On Thu, Apr 08, 2021 at 05:20:00PM +0800, Wang Yugui wrote:
> Hi,
>
> > On Thu, Apr 08, 2021 at 07:28:01AM +0800, Wang Yugui wrote:
> > > Hi,
> > >
> > > > > > > upper caller:
> > > > > > > nofs_flag = memalloc_nofs_save();
> > > > > > > ret = btrfs_drew_lock_init(&root->snapshot_lock);
> > > > > > > memalloc_nofs_restore(nofs_flag);
> > > >
> > > > The issue is here. nofs is set which means percpu attempts an atomic
> > > > allocation. If it cannot find anything already allocated it isn't happy.
> > > > This was done before memalloc_nofs_{save/restore}() were pervasive.
> > > >
> > > > Percpu should probably try to allocate some pages if possible even if
> > > > nofs is set.
> > >
> > > Thanks.
> > >
> > > I will wait for the patch, and then test it.
> > >
> >
> > I'm currently a bit busy with some other things. Adding support I don't
> > think will be much work, just a little bit tricky.
> >
> > I recommend carrying what you have minus the change to reserved percpu
> > memory for now. If I'm the one to write it, I'll cc you.
> >
> > Thanks,
> > Dennis
>
>
> In the recent test, another problem is triggered too with my extended
> percpu buffer size patch. maybe this info is helpful.
>
> problem:
> OS/VGA console is freezed , and no call stace is outputed.
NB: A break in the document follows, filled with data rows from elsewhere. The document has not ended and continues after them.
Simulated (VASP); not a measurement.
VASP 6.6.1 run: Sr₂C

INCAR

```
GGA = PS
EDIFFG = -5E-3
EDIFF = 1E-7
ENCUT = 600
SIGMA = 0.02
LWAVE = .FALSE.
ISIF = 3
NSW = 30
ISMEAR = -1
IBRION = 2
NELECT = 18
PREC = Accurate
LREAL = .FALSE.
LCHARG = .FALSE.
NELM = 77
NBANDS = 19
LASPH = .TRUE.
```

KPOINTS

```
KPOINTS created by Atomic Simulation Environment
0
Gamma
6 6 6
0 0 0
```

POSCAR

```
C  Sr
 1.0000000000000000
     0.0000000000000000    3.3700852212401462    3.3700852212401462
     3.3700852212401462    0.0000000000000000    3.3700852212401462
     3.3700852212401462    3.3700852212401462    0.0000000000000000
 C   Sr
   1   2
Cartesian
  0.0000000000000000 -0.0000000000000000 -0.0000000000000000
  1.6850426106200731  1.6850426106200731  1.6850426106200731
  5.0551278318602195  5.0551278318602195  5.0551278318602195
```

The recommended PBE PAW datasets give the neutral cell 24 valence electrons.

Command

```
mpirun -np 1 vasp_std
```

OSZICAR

> Just some info is outputed to IPMI/dell iDRAC
> 2 | 04/03/2021 | 11:35:01 | OS Critical Stop #0x46 | Run-time critical
> stop () | Asserted
> 3 | Linux kernel panic: Fatal excep
> 4 | Linux kernel panic: tion
> 5 | 04/05/2021 | 19:09:14 | OS Critical Stop #0x46 | Run-time critical
> stop () | Asserted
> 6 | Linux kernel panic: Fatal excep
> 7 | Linux kernel panic: tion
> 8 | 04/06/2021 | 13:08:42 | OS Critical Stop #0x46 | Run-time critical
> stop () | Asserted
> 9 | Linux kernel panic: Fatal excep
> a | Linux kernel panic: tion
> b | 04/08/2021 | 02:12:46 | OS Critical Stop #0x46 | Run-time critical
> stop () | Asserted
> c | Linux kernel panic: Fatal excep
> d | Linux kernel panic: tion
Unfortunately non of the above to me is useful.
> kernel: at least 5.10.26/5.10.27/5.10.28
>
> This problem is triggered by our application, NOT xfstests.
> But our applicaiton have some heavy write load just like xfstest/generic/476.
> Our application use at most 75% of memory, if still not enough,
> it will write out all buffer info to filesystem.
Do you use cgroups at all? If yes can you describe the workload pattern
a bit.
> This problem is happen in linux kernel 5.10.x, but not happen in linux
> kernel 5.4.x. It have high frequency to repduce too.
Ah. Can you try the following patch?
https://lore.kernel.org/lkml/[email protected]/
Thanks,
Dennis